Here are the number of states that had negative SCI growth at the start of these six recessions:
- February 1980: 30 states
- August 1981: 30 states
- August 1990: 26 states
- April 2001: 24 states
- January 2008: 9 states
- March 2020: 35 states
- Average: 26 states
The 2008 recession is clearly an outlier. The likely reason is that it was unclear at the time that the economy had entered a recession. In April 2008, the advance estimate showed that real GDP increased at a 3.2% annual rate in the first quarter of 2008. By the time of the third estimate, released in June 2008, first-quarter growth was revised up to 3.7%. Likewise, the advance estimate for second-quarter real GDP growth was 1.9%, which was subsequently revised to 2.8%. The current estimates that reflect all subsequent revisions of 2008 numbers show that real GDP declined at a 1.6% rate in the first quarter but increased at a 2.3% rate in the fourth quarter.

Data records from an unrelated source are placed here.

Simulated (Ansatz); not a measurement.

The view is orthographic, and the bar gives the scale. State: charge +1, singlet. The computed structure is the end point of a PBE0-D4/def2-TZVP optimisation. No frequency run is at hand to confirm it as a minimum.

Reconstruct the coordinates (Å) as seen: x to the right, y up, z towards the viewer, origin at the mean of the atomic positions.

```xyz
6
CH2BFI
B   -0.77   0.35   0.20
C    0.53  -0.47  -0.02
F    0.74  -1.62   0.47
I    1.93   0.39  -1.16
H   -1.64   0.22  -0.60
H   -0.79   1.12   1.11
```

It was not until the failure of Lehman Brothers in September 2008, which triggered a sharp decline in equity prices and an economywide plunge in economic activity, that most economists viewed a recession as highly likely. By October 2008, 47 states registered negative SCI growth.
The punchline: as the report authors rhetorically ask in the final section, “Is the U.S. Tipping into a Recession?”…
In sum, a threshold estimate based on this analysis shows that 26 states need to have negative growth in the SCI to have reasonable confidence that the national economy entered into a recession. Excluding the 2008 outlier raises the threshold to 29 states.
So, where are we now? In October 2022, 27 states had negative growth in the SCI. That would exceed the six-recession average of 26 states but would fall short of the outlier-adjusted estimate (excluding 2008) of 29.
Their unstated answer: yes.
Putting it all together, in just the past month we have seen (or rather read) the following:
- Philadelphia Fed admitting over 1 million jobs “created” in Q2 never actually happened
- Cleveland Fed admitting core CPI is far lower than what the BLS reports, and what the Fed feeds into its models.
- And now, the St. Louis Fed effectively saying that based on the number of states with negative growth, the US is effectively in a recession.
While we don’t know if these attacks on the Fed’s credibility by its own economists will be sufficient to force Powell to pivot, they will certainly be used by the Fed’s political enemies (because for the past year, whether he wanted to or not, the Fed has become Biden’s most powerful tool, and one which will now be attacked by Republicans) to seek a full reversal in Fed policies and it is safe to say, that they will get it.